She wants to know how she can love the Bible again – which I believe is a question many Christians would ask if they had the courage. The Bible has become such a known quantity to so many of us, pressed into a theological framework that requires that we wring every text, every parable, every poem, every song, every apocalyptic vision into a - usually simplistic - answer to the question “How do I get to Heaven when I die?”.
Some of us have become bored with it. Others feel unseen and unheard. Many have been abused. We have gotten tired of reading it in the same old way and long for the new life it promises but which our leaders are not showing us.
But that’s not what this post is about. In the chapter on Hagar she writes some things about the church and power that I thought were relevant for today, as the white American evangelical church has been on a journey to sit in the seat of power in the US for a number of decades now, invited by the Republican Party and spurred to action by the fury of the culture wars.
As you may know, the first centuries of Christian church history were ones of marginalization and persecution. They were also centuries of great growth. But in the early 4th century CE “the church and state had moved in together. The Roman emperor Constantine (306-337 CE) had converted to the faith, which meant, for the first time, Christians were no longer being slaughtered for sport. And the church gained a state budget. IN Constantine’s empire, claiming Christianity no longer required an appetite for controversy, unlike in the previous two centuries, when martyrdom at the hands of the state had become a popular and revered cause of death. Now, to be Christian was to have power. Hypothetically, someone could wield the name of Christ for political gain. Someone like, say, the emperor could poison his son, hang a rival, and still receive the Eucharist each Sunday if only he screwed up his face to penitent frown.

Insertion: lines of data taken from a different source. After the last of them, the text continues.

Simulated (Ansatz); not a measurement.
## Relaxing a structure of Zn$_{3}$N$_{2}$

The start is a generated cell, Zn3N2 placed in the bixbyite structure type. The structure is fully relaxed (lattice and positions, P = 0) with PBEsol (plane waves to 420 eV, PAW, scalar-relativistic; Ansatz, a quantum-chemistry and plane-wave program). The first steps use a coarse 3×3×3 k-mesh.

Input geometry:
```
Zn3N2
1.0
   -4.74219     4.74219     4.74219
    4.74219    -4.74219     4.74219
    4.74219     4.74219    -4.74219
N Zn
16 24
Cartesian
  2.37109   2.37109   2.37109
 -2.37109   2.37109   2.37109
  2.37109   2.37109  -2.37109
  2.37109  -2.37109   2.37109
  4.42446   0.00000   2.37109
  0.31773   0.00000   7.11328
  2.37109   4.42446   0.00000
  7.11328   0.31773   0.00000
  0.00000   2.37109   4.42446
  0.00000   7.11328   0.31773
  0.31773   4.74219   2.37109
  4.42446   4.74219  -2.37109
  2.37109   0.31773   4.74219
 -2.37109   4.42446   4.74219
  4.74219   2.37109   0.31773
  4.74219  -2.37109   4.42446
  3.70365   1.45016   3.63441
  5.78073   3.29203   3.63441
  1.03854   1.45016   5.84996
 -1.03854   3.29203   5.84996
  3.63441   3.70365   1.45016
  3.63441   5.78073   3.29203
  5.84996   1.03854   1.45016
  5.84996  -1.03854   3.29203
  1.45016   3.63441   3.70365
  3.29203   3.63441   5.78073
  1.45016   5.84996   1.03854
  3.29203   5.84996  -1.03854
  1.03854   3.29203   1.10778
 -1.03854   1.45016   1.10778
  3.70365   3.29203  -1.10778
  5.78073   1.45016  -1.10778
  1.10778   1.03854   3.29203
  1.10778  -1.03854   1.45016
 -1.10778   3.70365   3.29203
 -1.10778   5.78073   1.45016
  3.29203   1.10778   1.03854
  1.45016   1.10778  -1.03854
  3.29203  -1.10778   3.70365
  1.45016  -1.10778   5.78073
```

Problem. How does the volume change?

Whenever the church has gained power and wealth throughout history, corruption and exploitation follow. The age of Constantine resembles our own with uncomfortable clarity. Then and now, church leaders sidle up to candidates with whom they share nothing in common except the hunger for power.”
“The United States is a country where politics and religion intertwine dysfunctionally. Pastors reach beyond the pulpit and into the White House – not for the sake of the vulnerable, but for their own dominance, for the sake of authority. Likewise, politicians claim religious allegiance for a competitive edge. The rich fill our closets with clothing constructed by impoverished hands. And marginal populations starve as food pantries lose funding while billionaires blast rockets into the stars for four-minute joy rides. In other words, every human society, including our own,…had the potential to use God as a tool to uplift strength and denigrate weakness. We prefer comfort to the poverty and homeless wanderings of Jesus and his prophets.”
[This post is written on the day Pope Francis died. Obviously, he was a man who held much power, as has the Roman Catholic Church for millennia. And yet - he tried in many ways to demonstrate the humility and servanthood to which Jesus calls us. Hopefully the Church will learn from him and continue on the same path. To be honest, I'm not super optimistic about that.]